Annual vincas come in many colors. (Image: Jupiterimages/Photos.com/Getty Images)

Two plants are known by the common name vinca. The name is just about the only thing the plants have in common: One is a perennial ground cover for shade and the other is a mounding annual for sun. Despite the confusing name, it's not hard to tell the two plants apart.

Annual Vinca

Annual vincas (Catharanthus roseus) are heat-loving, annual bedding plants for full sun. There are many different types or "series" of vinca available, in heights from 6 to 18 inches. Most annual vincas are white or shades of pink or lilac; there are no true blue or yellow varieties available.

Annual Vinca Culture

Grow annual vincas in full sun or very light shade, as they will not flower well without at least six hours of direct sunlight. Space the plants 8 to 10 inches apart and feed them lightly when you first install them. They'll need supplemental watering for the first two or three weeks, but once established, vincas are drought-tolerant and need watering only during extended dry spells. The plants are self-cleaning and don't need deadheading. Annual vincas are sensitive to cold and will be ruined by even a light frost.

Periwinkle

Periwinkle or creeping myrtle (Vinca minor) is a 6-inch, creeping perennial ground cover for partial to full shade. This fine-textured evergreen spreads at a medium rate and is often used under shrubs and trees, as it doesn't climb up into the larger plants like ivy will. Periwinkle has a big flush of blue, purple or white flowers in spring, followed by sporadic flowering throughout the rest of the season. Both white-and-green and yellow-and-green variegated cultivars are available. Vinca minor is hardy to U.S. Department of Agriculture plant zone 4.
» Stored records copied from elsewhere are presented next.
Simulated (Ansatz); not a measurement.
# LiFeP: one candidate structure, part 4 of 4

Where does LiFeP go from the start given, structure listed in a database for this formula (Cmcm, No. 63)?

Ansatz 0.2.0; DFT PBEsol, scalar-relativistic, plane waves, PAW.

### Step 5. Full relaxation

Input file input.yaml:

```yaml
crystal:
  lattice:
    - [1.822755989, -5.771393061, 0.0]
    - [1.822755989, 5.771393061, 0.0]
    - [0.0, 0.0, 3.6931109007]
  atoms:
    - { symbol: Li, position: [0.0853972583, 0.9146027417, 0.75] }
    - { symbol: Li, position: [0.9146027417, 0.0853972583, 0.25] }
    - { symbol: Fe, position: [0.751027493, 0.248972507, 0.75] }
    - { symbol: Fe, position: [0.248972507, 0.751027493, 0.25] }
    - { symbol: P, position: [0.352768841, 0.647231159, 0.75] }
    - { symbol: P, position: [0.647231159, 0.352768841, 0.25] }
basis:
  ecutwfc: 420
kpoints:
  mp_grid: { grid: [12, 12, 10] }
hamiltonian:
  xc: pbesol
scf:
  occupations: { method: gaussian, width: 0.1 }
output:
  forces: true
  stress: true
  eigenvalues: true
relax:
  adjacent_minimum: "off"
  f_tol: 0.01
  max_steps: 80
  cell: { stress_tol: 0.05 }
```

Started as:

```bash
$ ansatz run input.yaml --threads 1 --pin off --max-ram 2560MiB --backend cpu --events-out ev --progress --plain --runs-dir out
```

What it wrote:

Periwinkle's big cousin (Vinca major) is known as bigleaf or greater periwinkle. It grows up to 12 inches high, with larger leaves and flowers, and while it also spreads, it makes a more mounding or undulating ground cover than V. minor. Bigleaf periwinkle is most commonly seen in the South, as it's hardy only to zone 6, where it may suffer die-back during harsh winters. The variegated forms of bigleaf periwinkle are also sold in individual pots as trailing plants for large, mixed container gardens.

Perennial Vinca Culture

Both "Vinca minor" and "V. major" need the same growing conditions. Plant them in partial to full shade in moist, well-drained soil in areas where they can spread out. They're good choices for under-planting shrubs and trees, as a lawn substitute in shady spots and for controlling erosion on slopes. If they suffer leaf burn during the winter, give them a haircut with your mower set on its highest setting.